When Ernst vom Rath went to work on the morning of November 7, 1938, he had no idea he would soon be mortally wounded—or that his death would serve as the excuse for a two-day terror attack on German Jews. He was at work at the German embassy in Paris when Herschel Grynszpan, a 17-year-old Polish Jew, walked up to him and fired five times at close range.
Days later, vom Rath was dead and the streets of Germany were littered with shards of broken glass. The young diplomat’s death was used as the excuse for Kristallnacht, a two-day, nationwide pogrom against Germany’s Jews that is now seen as a harbinger for the Holocaust. But who was the man whose death supposedly instigated the violence, and why did Grynszpan kill him?
Vom Rath would not even be a historical footnote had it not been for the political forces that swept through Germany when he was in his early twenties. He was born in 1909 to a Frankfurt politician, and later studied law. In 1932, he made a decision that would influence not only his brief life but world history: He joined the Nazi Party.
Hitler was not yet in power, but the party was increasingly attracting Germans looking for relief from the country’s financial plight in the aftermath of World War I. Vom Rath was an enthusiastic participant, and in 1933 he joined the party’s paramilitary wing. The Sturmabteilung, or SA, was known for its violence and loyalty to the party’s leader, Adolf Hitler. Functioning as a kind of private army, it protected Nazi rallies, hassled Jews and engaged in street violence on behalf of the party.
This loyalty was rewarded. In 1934, Hitler purged the SA of suspected enemies, consolidating his own political power and putting the most dedicated Nazis in charge. Apparently, vom Rath passed the test—he survived the purge and became a low-level diplomat.
Still, he may never have been in the history books if not for his murder. Witnesses said that Grynszpan simply walked into the embassy, asked vom Rath a question, and shot him. The boy didn’t resist arrest, and while in custody he told authorities that he had shot vom Rath as an act of revenge for the expulsion of Polish Jews from Germany earlier in 1938. Though Grynszpan lived in Paris, he had heard that his parents, like thousands of other Jews, were living in limbo in a refugee camp near the Polish border after they were denied entry into Poland.

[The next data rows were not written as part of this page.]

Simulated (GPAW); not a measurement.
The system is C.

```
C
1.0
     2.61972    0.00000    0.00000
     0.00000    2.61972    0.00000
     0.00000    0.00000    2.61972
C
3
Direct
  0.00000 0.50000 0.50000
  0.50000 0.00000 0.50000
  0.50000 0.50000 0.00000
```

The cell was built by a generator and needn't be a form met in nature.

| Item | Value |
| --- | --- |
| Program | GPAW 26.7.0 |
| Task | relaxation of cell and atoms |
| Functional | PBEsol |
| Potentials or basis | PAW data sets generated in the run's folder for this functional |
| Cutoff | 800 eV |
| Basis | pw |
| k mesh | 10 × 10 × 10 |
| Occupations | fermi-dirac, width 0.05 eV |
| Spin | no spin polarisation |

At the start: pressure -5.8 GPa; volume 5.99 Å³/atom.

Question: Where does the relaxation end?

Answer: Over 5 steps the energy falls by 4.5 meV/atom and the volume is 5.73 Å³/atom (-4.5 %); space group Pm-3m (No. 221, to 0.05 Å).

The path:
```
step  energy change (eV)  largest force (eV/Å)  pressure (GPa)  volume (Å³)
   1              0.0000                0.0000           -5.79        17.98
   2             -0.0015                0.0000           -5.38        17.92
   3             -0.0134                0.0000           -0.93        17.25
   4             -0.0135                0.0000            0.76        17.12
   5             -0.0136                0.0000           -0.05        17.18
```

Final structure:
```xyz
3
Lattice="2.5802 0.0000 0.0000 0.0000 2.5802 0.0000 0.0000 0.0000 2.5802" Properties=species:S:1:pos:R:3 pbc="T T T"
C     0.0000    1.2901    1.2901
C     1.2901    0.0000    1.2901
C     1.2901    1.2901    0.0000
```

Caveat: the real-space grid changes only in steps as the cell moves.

However, Grynszpan also gave another reason for killing vom Rath: he claimed the two had had a sexual affair. Soon thereafter, vom Rath’s planned show trial was dropped, presumably to prevent embarrassment that might result from those revelations. However, it’s unclear if Grynszpan’s story was true.
The story could have been a way to protect the young man at trial and divert attention from his crime to a sex scandal. But German historian Hans-Jürgen Döscher claims that the relationship claims were likely true and that both Grynszpan and vom Rath frequented the gay bars of bohemian Paris. According to Döscher’s version of events, Grynszpan, who was living in Paris illegally, murdered his partner after the diplomat failed to follow through on a promise to get him identity papers.
Regardless of the reason, the murder was the perfect excuse for the Nazis to escalate their campaign of hatred against Jews. Hitler sent his personal doctor to care for vom Rath and when he died, propaganda minister Joseph Goebbels gave a speech indicating that the Nazis would not quash any “spontaneous” protests against the Jews, who were blamed for the murder.
Conveniently, vom Rath died on the anniversary of the Beer Hall Putsch, a failed 1923 coup that catapulted Hitler into the German national consciousness. Whipped into a frenzy by Goebbels’ words and their hatred of Jews, Nazis all over the country began to prepare for violence. Though violence appeared spontaneous, it was anything but: It was well organized and dictated by specific instructions from the Nazi Party.
Between November 9 and 10, 267 synagogues, countless businesses and the homes of thousands of Jews were looted and destroyed. At least 91 Jews were killed and up to 30,000 men were arrested merely because they were Jewish. The pogrom is now seen as the unofficial kickoff of the Holocaust—a powerful message that Jews were unwelcome in Germany.
A week after his death, vom Rath was given a lavish state funeral. “We understand the challenge, and we accept it,” Foreign Minister Joachim von Ribbentrop said during his funeral oration. Germany’s war on Jews had begun in earnest.
Though many details of the murder of European Jews by the Nazis are now known, Grynszpan’s fate is still unclear. He was held for years pending a show trial intended to blame the events of the war on Jews, but it is uncertain what happened to him after 1942. In 2016, a photo surfaced that might show Grynszpan in a displaced person’s camp in 1946.
It remains unknown if he really was the man depicted in this photo or if he managed to survive the war. He was pronounced dead in 1960—the same year vom Rath’s brother sued a journalist who wrote about the alleged relationship between Grynszpan and the diplomat.